A more sinister erotic gavotte — that’s to say, one that couples come-ons with the occasional brandishing of knives — can be found in the intimate downstairs space of Trafalgar Studios, where Stephen Clark’s “Le Grand Mort” is running through Oct. 28. (As with “B” and “Ramona Tells Jim,” the play is told straight through, with no intermission.)

Are we watching the finished product that everyone intended? That is difficult to say, given that Mr. Clark, who died last October at 55, has a diverse list of credits that includes the 2010 West End musical version of “Love Story,” which he co-wrote with the composer Howard Goodall.

One wonders, then, what nips and tucks the playwright might have made to an overextended two-hander that conceals whatever provocations it may genuinely possess beneath a lot of rhetorical bluff and bluster. The first third or so finds the play’s main attraction, the comedian Julian Clary, in a rare acting role, cooking up a tasty-smelling Italian meal while musing aloud on all manner of topics — sex, death and necrophilia heading the list. Among the many people floated for consideration are Princess Diana, Rasputin and Jesus Christ.

Playing a failed architect named Michael with an apparent gift for pickups, Mr. Clary soon leaves off pondering the sexual suggestiveness of the Passion to be joined by his dinner guest, Tim (James Nelson-Joyce). Scarcely have the two men ceased rehashing the flirtatious lunchtime encounter in a pub that led to this, um, cosier invite before Tim sheds his clothes like some sort of human incarnation of Michelangelo’s David. (In fact, it’s Leonardo and not his Renaissance colleague who is specifically referenced in Justin Nardella’s gleaming set, Michael’s stainless steel kitchen the last word in spotlessness.)
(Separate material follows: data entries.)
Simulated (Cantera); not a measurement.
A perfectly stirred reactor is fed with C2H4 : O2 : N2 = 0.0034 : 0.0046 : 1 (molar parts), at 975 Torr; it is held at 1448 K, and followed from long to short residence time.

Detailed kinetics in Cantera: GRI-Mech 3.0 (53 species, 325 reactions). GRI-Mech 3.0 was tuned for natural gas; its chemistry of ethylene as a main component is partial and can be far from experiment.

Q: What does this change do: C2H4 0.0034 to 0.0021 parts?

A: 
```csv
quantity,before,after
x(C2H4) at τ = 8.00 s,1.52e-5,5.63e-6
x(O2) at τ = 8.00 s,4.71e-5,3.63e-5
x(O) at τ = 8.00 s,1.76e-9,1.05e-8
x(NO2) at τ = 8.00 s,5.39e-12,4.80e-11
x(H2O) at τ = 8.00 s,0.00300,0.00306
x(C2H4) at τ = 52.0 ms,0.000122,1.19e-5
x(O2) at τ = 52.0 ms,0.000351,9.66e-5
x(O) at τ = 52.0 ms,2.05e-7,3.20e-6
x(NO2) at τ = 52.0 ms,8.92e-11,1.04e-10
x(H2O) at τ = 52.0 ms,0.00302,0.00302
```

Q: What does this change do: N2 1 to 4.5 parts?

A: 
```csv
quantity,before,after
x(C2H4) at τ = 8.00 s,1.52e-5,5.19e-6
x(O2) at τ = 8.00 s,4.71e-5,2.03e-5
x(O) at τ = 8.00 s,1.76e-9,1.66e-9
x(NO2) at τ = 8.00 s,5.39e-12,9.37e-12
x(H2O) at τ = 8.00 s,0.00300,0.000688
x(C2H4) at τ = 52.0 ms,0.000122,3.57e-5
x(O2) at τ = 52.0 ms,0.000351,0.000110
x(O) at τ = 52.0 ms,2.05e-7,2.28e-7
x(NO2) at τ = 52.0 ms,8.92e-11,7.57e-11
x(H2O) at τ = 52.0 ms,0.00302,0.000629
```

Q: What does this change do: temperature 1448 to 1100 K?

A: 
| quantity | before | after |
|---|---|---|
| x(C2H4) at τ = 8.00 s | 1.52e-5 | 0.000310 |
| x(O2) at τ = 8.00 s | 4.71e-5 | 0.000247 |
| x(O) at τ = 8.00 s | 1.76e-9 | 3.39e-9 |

As directed by Christopher Renshaw, a 1996 Tony nominee for “The King and I,” the verbal byplay between the men gives way to a physical entanglement inhabiting that dangerous netherworld — hinted at in the play’s title — where libido gives way to potential loss of life. That the result fails to generate much charge is due in part to the galloping excesses of the writing and to one’s impression that neither actor seems entirely comfortable with the tonal changes required.

As the monologuist on view at the start, Michael is drawn to language that comes in threes: “defiled, desecrated, devoured,” to cite but one example, or, with reference to the puttanesca sauce he is busy tasting, “oh yes yes yes.” I admit to losing patience with “Le Grand Mort” well before its apparent move toward grand guignol. On the other hand, were Mr. Clary to invite anyone I know to dinner, I’d encourage them to say yes.